Language Model Creation

I’m trying to create a trie and am encountering the following error:

terminate called after throwing an instance of 'lm::FormatLoadException'
  what():  native_client/kenlm/lm/binary_format.cc:131 in void lm::ngram::MatchCheck(lm::ngram::ModelType, unsigned int, const lm::ngram::Parameters&) threw FormatLoadException.
The binary file was built for probing hash tables but the inference code is trying to load trie with quantization and array-compressed pointers
Aborted (core dumped)

I am following the tutorial here which was used to make a French model. I was able to make the binary with the following in KenLM:

/lmplz --text vocabulary.txt --arpa words.arpa --o 3
/build_binary -T -s words.arpa language.binary

I’m attempting to make the trie as follows:

native_client/generate_trie alphabet.txt language.binary vocabulary.txt trie

According to this Github issue this may be caused by the switch in the language model tooling. I changed my command to generate the binary by adding “trie” for [type] as recommended in the issue.

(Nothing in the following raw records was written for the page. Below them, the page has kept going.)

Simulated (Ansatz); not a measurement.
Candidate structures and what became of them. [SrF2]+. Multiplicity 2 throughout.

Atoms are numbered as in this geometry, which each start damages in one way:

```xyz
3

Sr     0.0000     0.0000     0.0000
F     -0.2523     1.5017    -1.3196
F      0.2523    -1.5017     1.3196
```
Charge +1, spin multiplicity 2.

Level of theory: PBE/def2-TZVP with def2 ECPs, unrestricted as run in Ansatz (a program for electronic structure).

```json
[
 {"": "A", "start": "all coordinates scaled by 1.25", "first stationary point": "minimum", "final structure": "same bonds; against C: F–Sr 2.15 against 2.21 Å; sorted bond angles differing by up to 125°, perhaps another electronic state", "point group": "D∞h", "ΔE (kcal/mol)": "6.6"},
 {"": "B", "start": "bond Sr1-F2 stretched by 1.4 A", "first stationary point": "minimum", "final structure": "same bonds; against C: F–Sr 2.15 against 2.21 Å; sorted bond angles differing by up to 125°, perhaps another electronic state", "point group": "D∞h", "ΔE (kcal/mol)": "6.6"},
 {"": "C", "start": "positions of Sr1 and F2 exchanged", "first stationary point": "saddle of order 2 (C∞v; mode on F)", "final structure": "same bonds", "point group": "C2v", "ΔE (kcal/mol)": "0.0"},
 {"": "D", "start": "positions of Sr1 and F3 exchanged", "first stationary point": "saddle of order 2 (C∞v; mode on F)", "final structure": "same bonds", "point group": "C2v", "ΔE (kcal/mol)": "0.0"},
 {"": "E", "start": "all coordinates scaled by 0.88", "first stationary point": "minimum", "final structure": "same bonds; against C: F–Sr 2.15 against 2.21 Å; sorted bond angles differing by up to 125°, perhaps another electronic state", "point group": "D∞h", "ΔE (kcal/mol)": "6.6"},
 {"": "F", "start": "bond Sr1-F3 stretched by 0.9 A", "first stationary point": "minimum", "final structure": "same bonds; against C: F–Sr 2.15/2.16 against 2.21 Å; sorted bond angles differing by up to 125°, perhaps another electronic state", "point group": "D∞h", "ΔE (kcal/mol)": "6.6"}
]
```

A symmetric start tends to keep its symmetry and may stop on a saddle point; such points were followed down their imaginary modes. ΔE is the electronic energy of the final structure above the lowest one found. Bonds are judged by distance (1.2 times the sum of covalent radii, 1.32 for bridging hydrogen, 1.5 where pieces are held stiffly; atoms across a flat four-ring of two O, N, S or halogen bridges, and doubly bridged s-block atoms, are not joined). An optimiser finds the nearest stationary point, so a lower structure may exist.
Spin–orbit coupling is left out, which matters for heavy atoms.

/build_binary -T -s trie words.arpa language.binary

That didn’t seem to make any change. I am using the native client master that was downloaded from the task cluster (it downloaded from here https://index.taskcluster.net/v1/task/project.deepspeech.deepspeech.native_client.master.cpu/artifacts/public/native_client.tar.xz).

I think this is a simple flag issue in creating the binary but I’m not sure what to change.

I should also say I’m using a KenLM build that is separate from my DeepSpeech installation. It seems the KenLM in DeepSpeech can be used for inference but also could be built fully to generate the binaries. I didn’t do this so I’m not sure if that is causing a problem.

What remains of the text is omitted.